Miss McGrady believes she knocked herself out while she was struggling to open the carriage door near the Ivanhoe station.


She was carried past Ivanhoe and Eaglemont and fell out before the train reached Heidelberg.



Argus (Melbourne, Vic. : 1848 - 1957), Saturday 24 May 1952, page 5

They thought she had died

A Thursday night dance in the city, a late train to Ivanhoe, found unconscious by the tracks Friday morning

This is last night's picture of Shirley McGrady, 16, of Waterdale rd., Ivanhoe.

She's the girl who fell from a train late on Thursday night.
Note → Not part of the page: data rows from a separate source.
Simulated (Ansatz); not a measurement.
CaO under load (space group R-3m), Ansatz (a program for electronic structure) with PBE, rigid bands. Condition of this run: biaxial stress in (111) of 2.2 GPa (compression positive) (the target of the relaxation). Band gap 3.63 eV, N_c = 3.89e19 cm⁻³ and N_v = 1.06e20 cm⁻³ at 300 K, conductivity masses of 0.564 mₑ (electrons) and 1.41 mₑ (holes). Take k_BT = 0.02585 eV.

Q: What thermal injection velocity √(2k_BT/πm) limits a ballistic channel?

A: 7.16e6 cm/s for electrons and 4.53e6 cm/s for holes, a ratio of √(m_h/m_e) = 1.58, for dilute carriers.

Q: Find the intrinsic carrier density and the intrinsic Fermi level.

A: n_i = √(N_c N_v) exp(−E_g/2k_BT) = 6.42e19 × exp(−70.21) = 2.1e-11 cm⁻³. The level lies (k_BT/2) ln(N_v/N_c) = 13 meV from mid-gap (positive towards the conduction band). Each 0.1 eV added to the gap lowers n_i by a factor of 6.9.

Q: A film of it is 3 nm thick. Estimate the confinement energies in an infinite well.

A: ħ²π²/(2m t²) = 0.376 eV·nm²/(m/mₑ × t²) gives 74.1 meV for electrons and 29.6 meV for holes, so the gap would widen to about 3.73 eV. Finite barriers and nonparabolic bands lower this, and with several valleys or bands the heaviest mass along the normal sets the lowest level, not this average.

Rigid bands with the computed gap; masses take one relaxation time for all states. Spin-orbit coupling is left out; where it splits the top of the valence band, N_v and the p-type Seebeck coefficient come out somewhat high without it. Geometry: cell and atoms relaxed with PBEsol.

She lay unconscious for five and a half hours by the railway line at Heidelberg.

Rescuers had to force her frost-stiffened legs straight.

Porter Jack Dunstan said: "We thought she was dead for a while."

During the night five trains had thundered by within an inch of her legs.

Shirley went to a dance in the city on Thursday night and caught the 11.30 train from Princes Bridge station.

"I tried to open the door to get out at Ivanhoe," she said.

"The door was stuck . . . I tried to push it open and bumped my head. I must have fallen on the floor and rolled out of the train after it left Eaglemont."


The details of young Miss Shirley McGrady's mis-adventure changed a bit between the WA & Victorian news reports, but the lass came up smiling, with no injuries.

Let's hope she had sympathetic railway staff ignoring her ticket was only valid to Ivanhoe.

Did she give a false address first up just in case she was deemed a fare-dodger?

7 hours or 5 and a half hours lying helpless by the track? Was Miss McGrady breaking her Mum's curfew. Poor girl must have been dazed and confused by the knock on the scone.

How was her luck rolling out of a door that was stuck closed?

Yes, I have had teenage children to interview re whereabouts, times, activities.